“Choose AFNetworking for your next project, or migrate over your existing projects—you’ll be happy you did!”
One of the most discussed points in software companies, between their managers and coworkers is about the question “rewrite the program or not rewrite it?”.
Many would argue that starting over is shooting yourself in the foot, because, after all, it would be a declaration that you screwed up and you couldn’t bear the errors from the past rather than understanding where you made mistakes. It would be like giving up, a moral weakness and a strategic bankruptcy. Worse: it’s going to be the same software with more and different bugs!
In Cheesecake Labs we deal a lot with HTTP requests, one of the most complex and unreliable parts of mobile development, and it’s really time-consuming to test every refactoring and commit in each new project. Every now and then, rewriting can’t be avoided at all.
However, would we go through lots of re-coding, if we had something that was widely used and worked wonderfully? What if there were an external library that made fairly complex networking operations possible, being extremely lightweight and easy to use? That is AFNetworking, which covers a great deal of our job. It’s robust, with a good acceptance of the community and it’s an open-source project, which means that everyone can (and does actively) collaborate to create a better framework. HTTP requests can be easily set up with this library, saving a great deal of time and energy, without losing efficiency in the process. It’s safe to say that strange bugs won’t be appearing if you make use of AFNetworking, as there are many people involved in the library’s updates.

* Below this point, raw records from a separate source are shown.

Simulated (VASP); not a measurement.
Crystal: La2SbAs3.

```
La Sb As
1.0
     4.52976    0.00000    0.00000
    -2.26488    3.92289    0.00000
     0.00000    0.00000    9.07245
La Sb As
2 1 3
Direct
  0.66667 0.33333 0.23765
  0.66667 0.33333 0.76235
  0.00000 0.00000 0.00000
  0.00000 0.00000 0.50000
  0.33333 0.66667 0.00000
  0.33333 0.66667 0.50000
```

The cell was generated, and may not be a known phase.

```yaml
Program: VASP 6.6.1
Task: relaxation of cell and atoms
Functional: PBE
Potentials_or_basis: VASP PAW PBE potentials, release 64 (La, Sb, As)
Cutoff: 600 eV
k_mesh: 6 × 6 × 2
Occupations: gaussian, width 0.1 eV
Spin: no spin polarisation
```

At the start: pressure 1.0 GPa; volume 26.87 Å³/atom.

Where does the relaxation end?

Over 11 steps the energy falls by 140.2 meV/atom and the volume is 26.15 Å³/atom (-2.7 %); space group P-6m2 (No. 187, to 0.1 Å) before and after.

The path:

We are currently working with AFNetworking in two projects. Although we use it for extremely similar functions, we’ve built slightly different structures: in the first project, we use the library’s code directly, explicitly importing parts (functions) and using them throughout our codebase; in the second one, we create an intermediate layer that provides a more organized and abstract usage of the core AFNetworking functions.
It’s really a miracle: 15,000 lines turning into half a dozen. It won’t look messy, ugly or with a ton of errors — that you’d probably do if you were (re)writing from zero. When you see something like AFNetworking, it is a turning point on networking programming. So, if you are experiencing troubles in that area and yet you never used this library, you are probably wasting your time.